The effect of buoyant convection on the buoyancy-driven spreading and draining of porous media gravity currents along a permeability jump

  • Author / Creator
    Khan, Md Imran
  • We investigate theoretically the impact of introducing convective dissolution along the interface of a (dense) miscible gravity current propagating up- and downdip along a permeability jump in a saturated, layered porous medium.

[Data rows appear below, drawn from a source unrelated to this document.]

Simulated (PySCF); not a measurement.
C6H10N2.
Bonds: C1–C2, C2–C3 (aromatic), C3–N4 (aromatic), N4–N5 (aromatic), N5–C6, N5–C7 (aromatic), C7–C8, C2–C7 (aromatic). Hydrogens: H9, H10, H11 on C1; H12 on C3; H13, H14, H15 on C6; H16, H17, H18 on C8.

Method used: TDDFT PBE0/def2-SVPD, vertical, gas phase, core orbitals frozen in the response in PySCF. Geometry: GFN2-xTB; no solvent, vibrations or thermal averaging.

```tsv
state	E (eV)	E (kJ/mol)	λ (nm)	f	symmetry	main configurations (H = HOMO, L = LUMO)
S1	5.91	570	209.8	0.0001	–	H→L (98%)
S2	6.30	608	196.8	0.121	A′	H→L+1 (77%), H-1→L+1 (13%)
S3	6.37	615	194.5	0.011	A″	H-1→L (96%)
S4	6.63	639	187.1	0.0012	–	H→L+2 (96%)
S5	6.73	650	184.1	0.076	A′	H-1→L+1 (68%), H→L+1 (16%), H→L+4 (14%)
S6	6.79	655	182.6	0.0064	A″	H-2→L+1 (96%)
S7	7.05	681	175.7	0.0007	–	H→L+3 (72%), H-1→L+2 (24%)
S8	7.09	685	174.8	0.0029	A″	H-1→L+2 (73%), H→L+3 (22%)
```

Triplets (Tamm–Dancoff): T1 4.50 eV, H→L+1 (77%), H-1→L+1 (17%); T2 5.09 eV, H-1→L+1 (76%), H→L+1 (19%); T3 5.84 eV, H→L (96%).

    Emphasis is placed on three different dissolution scenarios, namely constant dissolution, dissolution with simultaneous shutdown and dissolution with sequential shutdown. The last two modes are book-end opposite cases that make different assumptions concerning the mixing that arises along the gravity current-ambient interface. In the case of simultaneous shutdown, all portions of the interface experience the same rate of convective dissolution. Thus the point of shutdown, the instant at which the rate of dissolution begins to decrease,
    is everywhere the same. Simultaneous shutdown is associated with a rapid mixing of ambient fluid contaminated through dissolution in both the horizontal and vertical directions. By contrast, and in sequential shutdown, we neglect horizontal mixing in the ambient such that, in general, the rate of
    dissolution depends on position. In all three dissolution scenarios, we apply a sharp interface model and consider that the permeability jump separating the upper and lower layer of the porous medium makes an angle to the
    horizontal. To gauge the effectiveness of dissolution as a long-term trapping mechanism, e.g. for supercritical CO2 or acid-gas, we consider the temporal evolution of the storage efficiency and examine the impact of changing the dissolution strength, the (possibly infinite) time, t1, for the onset of shutdown and, for t1 < ∞, the e-folding decay time, t2, which prescribes the rate at which dissolution terminates. The along-jump distances traveled by the up- and downdip gravity currents fall as the dissolution strength increases. This observation has special importance when characterizing gravity current intermediate run-out lengths, defined (for not small t1) as the along-jump propagation distances where there exists a balance between the fluid supplied to the gravity current vs. that lost by a combination of dissolution and basal draining. The run-out lengths so defined are classified as intermediate because, for t > t1, shutdown decreases the rate of dissolution. The associated readjustment leads to a remobilization of previously-arrested gravity current fronts and the subsequent
    (though not indefinite) elongation of these along-jump flows. In turn, the distances traveled between intermediate and terminal run-out are shown to depend on the dissolution strength and t1. Contrasting sequential vs. simultaneous
    dissolution models, the former is associated with a high degree of injectate retention in the upper layer and is therefore associated with comparatively
    large storage efficiencies, E∗h. A more general comparison between dissolution models reveals regions of the parameter space where horizontal mixing in the ambient fluid plays a dynamically significant vs. minor role.

  • Subjects / Keywords
  • Graduation date
    Spring 2022
  • Type of Item
  • Degree
    Master of Science
  • DOI
  • License
    This thesis is made available by the University of Alberta Libraries with permission of the copyright owner solely for non-commercial purposes. This thesis, or any portion thereof, may not otherwise be copied or reproduced without the written consent of the copyright owner, except to the extent permitted by Canadian copyright law.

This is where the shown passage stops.